Recent announcements about Aureum—previously known as Hyperfiler—prompted a visit with Manuel Terranova, CEO of Peaxy. We reviewed the significant enhancements and here are the highlights of our discussion.

Peaxy’s mission is to support the data access needs of enterprises with product lifecycles extending over many decades. Typical prospects are F1000 enterprises such as energy, automotive, aviation and life sciences.

Located in San Jose, Calif., Peaxy has grown to about 45 employees since its founding in 2012. The company closed its Series B in September 2015. At its core, the company provides data solutions based on subscription licensing.

International Data Corporation (IDC) substantiates the significance of Peaxy’s mission by valuing its potential at over $4 billion for tools that support industrial R&D, analysis and Web infrastructure.

Terranova emphasized that the prime reason that prospects call is their need for a new data-centric business model to cope with the massive amounts of unstructured data—on a petabyte or even exabyte scale—often residing in multiple silos in their IT infrastructure.
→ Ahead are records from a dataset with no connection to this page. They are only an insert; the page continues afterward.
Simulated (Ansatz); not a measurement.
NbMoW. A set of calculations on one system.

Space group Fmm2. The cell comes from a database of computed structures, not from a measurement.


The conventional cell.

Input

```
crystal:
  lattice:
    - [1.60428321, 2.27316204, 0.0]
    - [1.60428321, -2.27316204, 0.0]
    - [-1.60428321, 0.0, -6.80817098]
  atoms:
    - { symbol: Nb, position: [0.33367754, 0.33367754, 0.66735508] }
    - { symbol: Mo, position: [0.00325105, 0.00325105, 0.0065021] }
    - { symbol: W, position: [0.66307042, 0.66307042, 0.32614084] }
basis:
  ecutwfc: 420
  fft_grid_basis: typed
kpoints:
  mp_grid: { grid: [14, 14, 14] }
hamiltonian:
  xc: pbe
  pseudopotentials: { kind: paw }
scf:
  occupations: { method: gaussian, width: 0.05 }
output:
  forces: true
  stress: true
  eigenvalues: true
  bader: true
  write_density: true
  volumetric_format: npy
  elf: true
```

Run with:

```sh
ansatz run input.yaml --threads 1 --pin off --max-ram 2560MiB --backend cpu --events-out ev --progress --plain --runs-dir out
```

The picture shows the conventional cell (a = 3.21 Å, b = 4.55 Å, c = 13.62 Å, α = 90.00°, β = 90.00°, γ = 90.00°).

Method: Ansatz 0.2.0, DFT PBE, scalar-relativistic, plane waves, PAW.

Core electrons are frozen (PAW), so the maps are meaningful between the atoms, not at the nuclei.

Throughout our discussion, Terranova used the expression “three crown jewels” of an R&D environment: geometry, simulation and telemetry data. Thus, the likely buyer would be engineering management desiring a solution without IT assistance and seeking a lower total cost of ownership (TCO) of their IT infrastructure. From a competitive standpoint, protecting an enterprise’s service margins is a motivating factor.

We discussed typical applications demanding “longevity,” another critical dimension to big data’s volume, velocity and variety. He emphasized that longevity is a key value of Aureum’s capabilities. Also, the ability to commingle these three data sets in a single namespace for analysis is important to recognize. For example, an engineer can compare telemetry readings to specs and the simulations that validated the design. With long-term storage management, R&D can access data for as long as 50 years, the typical life span of an aircraft, for instance.